Britain's top two confectioners, Cadbury Schweppes PLC and Kit Kat-maker Rowntree PLC, have become tempting targets for U.S. and Swiss bidders in what the British have dubbed the candy bar wars.

The bidding and stake-building reflect a trend among consumer companies to go global by acquiring existing, strong brands, which are almost prohibitively expensive to create from scratch, analysts say.The moves also reflect Swiss companies' concerns about the approach of 1992, when the Common Market is to become one barrier-free market of 320 million consumers.

Because Switzerland is not a member, Swiss companies are eager to buy operations within the 12-nation European Community, said Felicity Smith, an analyst with the London investment firm Hoare Govett Ltd.

The candy bar wars also underscore the key roles Cadbury and Rowntree play in the industry and the importance of Britain as a confectionery market.

The two companies rank among the world's largest chocolate-makers, as do the Swiss suitors for Rowntree, Nestle S.A. and Jacobs Suchard S.A.

The American company General Cinema Corp., which said it wants to increase its stake in Cadbury, has interests in movie theaters and soft drink bottling.

In Britain - the third-largest chocolate consuming country in the world after Switzerland and Norway - Cadbury has the largest share of the $3.9 billion chocolate market, or 30 percent, according to the London brokerage firm Henderson Crosthwaite Ltd.

Rowntree comes in a second with 26 percent, and U.S.-based Mars Inc. is third with 24 percent, the firm said.

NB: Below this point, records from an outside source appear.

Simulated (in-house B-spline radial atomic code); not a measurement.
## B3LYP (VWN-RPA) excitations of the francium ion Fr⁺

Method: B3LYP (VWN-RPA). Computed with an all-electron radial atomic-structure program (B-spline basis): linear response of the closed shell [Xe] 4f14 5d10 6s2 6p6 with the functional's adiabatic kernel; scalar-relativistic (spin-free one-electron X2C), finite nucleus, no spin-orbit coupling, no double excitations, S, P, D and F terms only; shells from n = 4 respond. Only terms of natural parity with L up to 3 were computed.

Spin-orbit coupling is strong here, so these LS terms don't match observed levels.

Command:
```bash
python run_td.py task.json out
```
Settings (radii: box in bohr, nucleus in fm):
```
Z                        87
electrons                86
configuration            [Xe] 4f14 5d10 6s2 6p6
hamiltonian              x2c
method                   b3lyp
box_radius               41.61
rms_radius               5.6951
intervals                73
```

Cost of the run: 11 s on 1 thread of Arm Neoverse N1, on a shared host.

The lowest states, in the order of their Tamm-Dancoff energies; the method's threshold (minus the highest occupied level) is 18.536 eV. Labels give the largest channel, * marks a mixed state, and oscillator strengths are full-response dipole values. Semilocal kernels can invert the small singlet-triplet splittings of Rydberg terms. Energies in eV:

Cadbury's brands also include Canada Dry soft drinks.

Many Britons are not happy that two of their venerable institutions are being raided by foreigners.

"The fate of the (Rowntree) Yorkie bar has stirred the nation into a fit of patriotism," the Daily Telegraph newspaper said. "The Little English lobby has been in a lather . . . "

Rowntree hasn't made a direct approach to the government about possible intervention, but it is discussing the matter with "one or two people," a Rowntree spokesman said.

In Cadbury's case, General Cinema, which is headquartered in Chestnut Hill, Mass., said last week that it would increase its 17.7 percent stake in the British company, possibly through a tender offer.

London-based Cadbury, whose brands include Peter Paul's Mounds and Almond Joy candy bars, said any involvement or interference from General Cinema would be "unwelcome, and strongly resisted."